Todd Hornsby had a one-pitch save against UT-Martin in March 2011. Travis Stout had a two-pitch save against UAB earlier this season. Tanner Freshour had a three-pitch win in a five-inning victory over Samford in 2011. Josh Forrest had a three-pitch win over UL-Monroe in 2006.

Actually, Ponder was part of a big percentage play by Case in the eighth that worked perfectly for the Gamecocks (13-14, 7-3 OVC). The coach lifted left-handed starter Casey Antley, who once again was sharp and quick, to have right-hander Michael Mason face right-handed-hitting Tyler Schweigert. Mason got a four-pitch fly out to center and his day was done.

Case then brought in Ponder to face left-handed-hitting Caleb Howell, who Case believed the most effective hitter in the Panthers’ lineup and had an RBI triple earlier in the game.

Ponder threw a fastball that Howell lifted into left field to end the inning.

“They had been aggressive all day, swinging at first pitches, so it didn’t surprise me that they swung at the first one,” Gamecocks shortstop Andrew Bishop said. “He got the win for that? I didn’t know that.”

Even though the Gamecocks have several lefties in their stable, there was no doubt it was always going to be Ponder in that situation.

Case said “there’s more” to playing the percentages than just a straight righty-for-lefty switch.

“Cody Ponder is extremely, extremely tough against left-handed hitters, there’s no question,” Case said. “If all he faced was left-handed hitters, he’d win every game. They just don’t hit him.

“There are other left-handers who are different than him who are really tough on right-handers. Some soft lefties are really tough on right-handers and can’t get lefties out at all because their ball runs back to them. You look at all of that.”

EIU coach Jim Schmitz played the similar righty-on-righty percentage in the bottom of the inning without the same success.

Schmitz bought in right-hander Scott Houdek to face the parade of righties at the bottom of JSU’s lineup, but couldn’t get him out of the game while the Gamecocks were loading the bases. Bishop brought the run home with a sacrifice fly.

The Panthers (6-16, 0-6 OVC) had a lefty preparing to warm in the bullpen, but the Gamecocks ran up five straight right-handed hitters and never sent a lefty into the box before the inning ended.

Bishop broke out of a mini slump with two extra base hits and two RBIs. He had an RBI triple in second to drive home to give the Gamecocks a 1-0 lead and scored the tying run in the seventh after a leadoff double. He had been 1-for-22 in his previous six games.

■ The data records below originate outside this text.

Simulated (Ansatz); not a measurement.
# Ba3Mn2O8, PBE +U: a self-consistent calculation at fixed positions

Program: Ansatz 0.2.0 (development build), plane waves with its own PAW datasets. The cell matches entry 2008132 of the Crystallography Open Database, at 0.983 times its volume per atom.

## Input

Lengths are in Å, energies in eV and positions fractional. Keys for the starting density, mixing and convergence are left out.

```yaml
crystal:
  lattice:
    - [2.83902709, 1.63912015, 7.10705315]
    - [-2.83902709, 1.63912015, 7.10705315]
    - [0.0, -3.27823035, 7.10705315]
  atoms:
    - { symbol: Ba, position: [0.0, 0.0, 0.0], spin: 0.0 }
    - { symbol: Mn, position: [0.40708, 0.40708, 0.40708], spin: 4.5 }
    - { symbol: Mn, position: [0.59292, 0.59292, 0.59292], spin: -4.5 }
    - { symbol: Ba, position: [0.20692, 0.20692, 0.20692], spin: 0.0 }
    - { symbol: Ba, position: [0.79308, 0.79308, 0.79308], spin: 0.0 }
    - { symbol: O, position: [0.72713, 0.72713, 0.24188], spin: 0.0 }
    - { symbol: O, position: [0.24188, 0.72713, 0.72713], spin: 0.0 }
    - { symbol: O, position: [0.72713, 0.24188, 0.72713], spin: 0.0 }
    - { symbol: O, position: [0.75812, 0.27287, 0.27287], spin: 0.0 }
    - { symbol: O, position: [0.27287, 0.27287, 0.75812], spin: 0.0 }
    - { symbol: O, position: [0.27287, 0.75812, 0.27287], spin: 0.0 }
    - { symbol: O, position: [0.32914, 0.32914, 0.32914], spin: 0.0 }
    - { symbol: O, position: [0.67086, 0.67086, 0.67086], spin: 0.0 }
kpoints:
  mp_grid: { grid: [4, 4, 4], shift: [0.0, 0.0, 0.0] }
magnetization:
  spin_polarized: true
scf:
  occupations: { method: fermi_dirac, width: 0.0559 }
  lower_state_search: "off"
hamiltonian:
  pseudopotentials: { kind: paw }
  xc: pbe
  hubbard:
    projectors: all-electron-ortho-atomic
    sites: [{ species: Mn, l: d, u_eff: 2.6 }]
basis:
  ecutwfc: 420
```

“That was the best part because I had been struggling,” the junior shortstop said. “I hit some balls hard at people. You try to keep good confidence but it’s hard to when you feel all right in there and you hit balls hard and they don’t fall for you.

“You’ve just got to keep swinging and keep working in the cages, and today luckily was the day that it fell.”

With the lead, Case turned the ninth over to Stout and the right-handed closer got the Panthers in order – on seven pitches – for his seventh save of the year.